According to recent census data, just over 50 percent of Brazilians declare themselves as being black or mixed-race. However, watching 30 minutes of terrestrial Brazilian television, you’d think the country is overwhelmingly white. Black faces on national TV are still tragically rare. Moreover, when black actors do feature in these multi-million dollar novelas, they are almost always cast in subservient roles, such as maids, janitors and criminals.
Besides the prejudiced representation on screens, there have also been several instances of blatant racism in the history of the Brazilian novela. One of the most prominent cases was in 1994’s Pátria Minha (My Homeland), where in one particularly harrowing scene the character Raul Pelegrini (played by actor Tarcísio Meira) berated and racially abused his black servant Kennedy (played by Alexandre Morenno). The novela was subject to numerous complaints from Brazilian black movements for the terror and submissiveness of the abused servant, in an exchange which harked back to old master and slave relations.
More recently, Brazilian actor Taís Araújo became the first black woman to be given the leading role in a novela when she starred as Helena in 2009’s Viver a Vida (Live Life). While this was an important step, Araújo’s character was strangely marginalized throughout the novela, despite her top billing. One particular scene, in which Helena was violently assaulted by her white counterpart, gathered similar complaints to those for Pátria Minha.
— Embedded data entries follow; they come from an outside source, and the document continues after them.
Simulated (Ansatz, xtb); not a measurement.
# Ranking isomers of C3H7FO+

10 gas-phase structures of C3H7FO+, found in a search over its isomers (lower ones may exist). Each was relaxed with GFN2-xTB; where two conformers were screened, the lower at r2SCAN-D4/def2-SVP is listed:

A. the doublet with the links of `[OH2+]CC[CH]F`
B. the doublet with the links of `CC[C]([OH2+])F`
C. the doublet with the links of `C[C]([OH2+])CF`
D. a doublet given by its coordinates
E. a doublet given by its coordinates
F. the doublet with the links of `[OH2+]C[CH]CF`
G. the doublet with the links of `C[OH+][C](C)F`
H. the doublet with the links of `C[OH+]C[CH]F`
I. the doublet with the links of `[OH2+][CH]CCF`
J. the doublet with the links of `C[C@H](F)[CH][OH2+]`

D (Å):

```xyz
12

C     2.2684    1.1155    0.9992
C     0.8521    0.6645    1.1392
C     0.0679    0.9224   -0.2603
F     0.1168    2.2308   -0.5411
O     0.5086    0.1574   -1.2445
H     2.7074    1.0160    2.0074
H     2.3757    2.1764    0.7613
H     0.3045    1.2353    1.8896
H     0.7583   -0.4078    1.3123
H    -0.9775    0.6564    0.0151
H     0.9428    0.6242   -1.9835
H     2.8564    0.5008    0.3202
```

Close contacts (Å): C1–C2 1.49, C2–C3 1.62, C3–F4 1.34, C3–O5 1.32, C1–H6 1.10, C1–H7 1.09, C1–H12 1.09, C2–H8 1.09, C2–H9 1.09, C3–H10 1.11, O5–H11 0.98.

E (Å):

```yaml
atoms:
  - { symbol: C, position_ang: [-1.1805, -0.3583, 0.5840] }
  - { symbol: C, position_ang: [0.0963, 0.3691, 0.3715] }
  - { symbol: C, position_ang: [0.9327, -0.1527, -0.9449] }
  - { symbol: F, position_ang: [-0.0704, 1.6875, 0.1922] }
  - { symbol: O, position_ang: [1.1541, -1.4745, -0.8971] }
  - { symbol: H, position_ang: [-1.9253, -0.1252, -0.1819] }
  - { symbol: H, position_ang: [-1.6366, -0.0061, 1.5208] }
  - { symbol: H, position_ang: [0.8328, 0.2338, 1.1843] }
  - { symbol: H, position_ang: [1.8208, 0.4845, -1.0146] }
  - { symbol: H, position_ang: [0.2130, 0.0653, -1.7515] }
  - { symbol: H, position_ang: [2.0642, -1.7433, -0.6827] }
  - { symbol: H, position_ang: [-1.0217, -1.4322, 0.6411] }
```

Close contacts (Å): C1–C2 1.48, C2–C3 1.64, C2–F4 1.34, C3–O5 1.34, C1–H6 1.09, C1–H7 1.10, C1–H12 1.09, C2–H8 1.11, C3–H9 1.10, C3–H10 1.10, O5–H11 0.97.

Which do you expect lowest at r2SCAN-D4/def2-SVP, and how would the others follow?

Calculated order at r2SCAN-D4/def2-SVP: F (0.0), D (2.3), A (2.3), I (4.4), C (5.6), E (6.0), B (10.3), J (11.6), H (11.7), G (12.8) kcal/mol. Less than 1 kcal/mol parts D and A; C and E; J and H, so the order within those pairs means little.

Brazilian society has changed drastically over the last 15 years. During the government of former president Luiz Inácio Lula da Silva, millions of predominantly black individuals managed to escape poverty and concurrently a new lower middle-class was formed, an ascendant majority non-white group with increased purchasing power. For the longest time, however, this was not reflected on television. Black characters on novelas were still exclusively working-class or impoverished, with servile jobs.
Recently, this trend has begun to change, albeit gradually. In 2015, a light-hearted comedy novela aired which starred two black actors, real life husband-and-wife duo Lázaro Ramos and Taís Araújo, cast as a successful pop star, the eponymous Mister Brau, and his businesswoman wife, Michele.
The opening episode portrayed the two lead characters moving into their new luxury apartment in Rio de Janeiro and, upon seeing two black people playing in the swimming pool, the couple’s white, upper-middle-class neighbors decide to call security thinking the pair are trespassing. Though filmed in a light-hearted, comedic manner, the scene managed to serve as a biting criticism of the reality of the ascending black middle-class struggling to be accepted.
The program has consistently received high audience figures and has now completed three seasons, being renewed for a fourth in 2018.
Another important example of increased black representation in novelas came in 2013, with the International Emmy-winning Lado a Lado (Side By Side), which had a large number of black actors in its cast and portrayed early 20th century Rio de Janeiro and the aftermath of the abolition of slavery in 1888. While touching on important themes and including several strong black characters, Lado a Lado was by no means a huge breakthrough, with only a third of the cast being black and many of the protagonists only gaining success due to acceptance or assistance from their white “savior” counterparts.
Despite their particular issues, these two examples show how the ethnic makeup of Brazilian television, particularly its prime-time novelas, is beginning to change for the better, becoming gradually more and more representative of modern Brazilian society.